Eva was born in 1939 in the small town of Valle de Santiago in the Mexican state of Guanajuato. In the native language of her father, Nahuatl, her name means magical child. She says that her parents, Fidel and Conchita Silva, were also magical. Eva’s Aztec father and Otomí mother “could make beautiful things out of nothing,” she says. “They would go outside and collect plants to make paint or reeds to weave chairs…. I thought they were just, like, wow!”
As the family grew, life in Valle de Santiago became more difficult because jobs were scarce. Eva’s father had to look for work in El Norte, the United States. He took a job as a farm worker in Texas and left his wife and children at home. He often made less than one dollar a day, but he sent money home regularly and visited as often as he could. When Eva was three, he brought the family to Pharr, Texas. Everyone in the family worked. Eva’s job, as soon as she was old enough, was picking cucumbers and bag radishes before and after school.
It was hard for the family to move to a new country, but Eva’s parents made it easier. She says, “My father told us that although he was taking us out of Mexico, no one could ever take Mexico and our culture out of us.” Her parents often sang corridos to each other. A corrido is a Mexican ballad. Ballads are songs that tell stories. They also composed and recited poems, made clothing and furniture from scratch, and celebrated Mexican festivals with all the colorful splendor they could create with very little money. This early, ongoing experience with Mexican art and culture influenced Eva to become a traditional artist.

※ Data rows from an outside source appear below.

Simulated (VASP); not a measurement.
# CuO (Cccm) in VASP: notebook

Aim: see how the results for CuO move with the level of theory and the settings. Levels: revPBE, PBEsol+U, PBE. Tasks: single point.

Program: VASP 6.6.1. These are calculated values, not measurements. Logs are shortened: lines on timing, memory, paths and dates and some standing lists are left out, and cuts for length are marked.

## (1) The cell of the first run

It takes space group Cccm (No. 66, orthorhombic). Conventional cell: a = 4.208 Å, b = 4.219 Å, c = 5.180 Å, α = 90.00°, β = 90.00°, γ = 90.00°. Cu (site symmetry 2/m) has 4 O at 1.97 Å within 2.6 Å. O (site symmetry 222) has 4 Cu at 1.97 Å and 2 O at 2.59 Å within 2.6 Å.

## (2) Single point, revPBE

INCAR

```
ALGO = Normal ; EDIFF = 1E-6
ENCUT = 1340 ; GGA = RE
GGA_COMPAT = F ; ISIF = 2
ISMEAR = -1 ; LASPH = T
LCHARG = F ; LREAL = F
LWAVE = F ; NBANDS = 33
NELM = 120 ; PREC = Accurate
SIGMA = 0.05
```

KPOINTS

Although Eva’s family spent most of the day working the land, they always made time for art, poetry, music, and stories. For them, art was both beautiful and healing. It was also instructive, teaching how to live as a respectable person.
Eva’s parents not only nourished Eva’s soul with art, but they also nourished her body with healing plants and herbs. They were curanderos, or healers. Once a month, Eva’s mother made a special stew to help protect the family from colds and stomach problems. Eva still uses family recipes and remedies to help heal her family and people in her community.
When Eva was 15 years old, she and her family became migrant farm workers. After the harvesting season ended in Texas, they traveled, with many other workers, on a truck operated by the Amalgamated Sugar Company. The company drove them to its processing plant in Nyssa, Oregon, to work on its large sugar beet farms, processing sugar beets.
For three years, Eva’s family made the 2,000-mile trip between Pharr, Texas and Nyssa, Oregon. In 1957, the family decided to stay in Nyssa year round and make it their home. Soon after, Eva married Teodoro Castellanoz and began a family.
When Eva was 25, she returned to Mexico with her husband. On the trip, she was inspired when she saw a street vendor making coronas de azahares (crowns made from paper and wax orange blossom buds). Her parents had described these to her all her life, so she decided to learn this art form. She returned to Nyssa and began what would become a lifelong, creative calling. Eva won national recognition in 1987 when she was named a National Endowment for the Arts Heritage Fellow for her extraordinary artistry.
To Eva, making wax flowers is a spiritual act as well as a physical task. While she is forming her flowers, she prays for the new couple, the young woman entering adult life, or the newborn baby. She feels honored to participate in these rites of passage, and she believes that the person carrying her bouquet or wearing her corona will transform the inanimate flowers, giving them life and making them beautiful.
Each year Eva makes flowers for about a dozen events such as baptisms, quinceañeras, and weddings. Friends have encouraged her to market her work outside Nyssa, but she insists on working with people she knows personally, and she believes in charging people what they can afford. Here is what Eva says about her art:
Coronas de azahares are very important in our culture. They are symbolic of purity, chastity, and innocence. It starts in baptism and goes onto Holy Communion, quinceañera, and marriage. This art has a voice. Children have lots of fun doing this art. I have worked in many schools doing this with children and all of them make beautiful flowers and have a very good time doing it. All of my children know how to do this art and they help me share it with others. I have done an apprenticeship with one of my granddaughters. Another granddaughter did all her quinceañera things herself with just a little help from me.
Eva has lived and worked in Nyssa for more than 50 years. In addition to farming and working in factories, she has continued making flowers for friends and family on special occasions. She also shares her wisdom and skill with young people in the community. Now that she has retired, Eva spends her days playing with her grandchildren, sharing her art in workshops, and recommending healing practices to family and community members.